Writing Nonfiction Worthy of the
Literary Magazine: The Interview
With great pleasure, I interviewed
Amanda Bales recently. Even though I've spent some time working with
Amanda, and we've had plenty of conversations during recent months, I
was surprised at how little I knew Amanda Bales as a writer. Before
the interview, I spent a few hours reading some of her recent
publications (please see any links where available) and it really
made me question how well I knew my colleague. Our conversations
start with recaps of Umbrella Factory tasks, and they oftentimes end
with the state of affairs in the literary world. The impetus for the
following interview is a reaction to the lack of publishable
nonfiction submitted to Umbrella Factory Magazine. The supposition
is that if the editorial staff at UFM conducts interviews with
writers, principally with writers of nonfiction, the UFM nonfiction
department will grow. Since I had never conducted an interview
before, I logically started with a writer who I felt could help me
learn the process of the interview. I also chose I writer I greatly
admire.
Considerations
of Location on the Writing Process: An Interview with Amanda Bales.
May 2012.
AFI:
Thank you for participating in this interview.
Amanda:
First of all, let me just say that you are forever professional and
kind and polite and I endeavor to be more like you in such matters.
Now, let’s rock.
AFI: Typing your name in the Google
Search bar pulls up an Amanda Bales who has written across the web.

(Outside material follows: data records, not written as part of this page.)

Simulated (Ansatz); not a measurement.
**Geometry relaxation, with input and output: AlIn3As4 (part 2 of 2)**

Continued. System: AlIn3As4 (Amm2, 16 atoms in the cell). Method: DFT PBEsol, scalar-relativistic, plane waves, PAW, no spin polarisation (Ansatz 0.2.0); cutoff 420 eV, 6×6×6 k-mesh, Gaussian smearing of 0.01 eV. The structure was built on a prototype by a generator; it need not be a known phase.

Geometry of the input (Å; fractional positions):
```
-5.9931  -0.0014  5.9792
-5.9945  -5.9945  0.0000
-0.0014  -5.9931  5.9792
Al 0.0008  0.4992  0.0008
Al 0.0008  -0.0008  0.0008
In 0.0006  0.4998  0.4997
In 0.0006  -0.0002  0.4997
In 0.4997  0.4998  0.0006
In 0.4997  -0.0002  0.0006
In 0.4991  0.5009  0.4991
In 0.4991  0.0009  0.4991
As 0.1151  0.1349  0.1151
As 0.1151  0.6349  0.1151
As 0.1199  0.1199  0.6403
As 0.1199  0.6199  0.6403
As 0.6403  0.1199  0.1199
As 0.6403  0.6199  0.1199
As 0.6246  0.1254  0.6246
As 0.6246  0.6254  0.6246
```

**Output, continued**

Aside from the journals you list in your bio, someone interested in
reading your work can find you at Nashville Review, Northwind,
Umbrella Factory Magazine and NAP Books. Assuming that you
will publish more and more of your work, what implications do you
think a permanent archival of the above said pieces will have on your
career? In short, are you proud of your published work now and do
you expect to be in the future?
Amanda: Typing my name into Google
brings-up a whole lotta stuff about a girl who ran track for Missouri
and was really good at it. (Brief, weird story: There was a girl in
my MFA program at UAF who ran track for Kansas, and Amanda Bales was
her arch rival. When she saw my name on the incomers list, she
thought that really fast girl from Missouri had now followed her to
Alaska and would start besting her marathon times. When I arrived,
she was more than relieved. I will never best anyone’s marathon
time.)
Now, because I am who I am, and because
life is what it is, I cannot work off of an assumption like the one
you state above. Let’s shove it aside and focus on the “in short”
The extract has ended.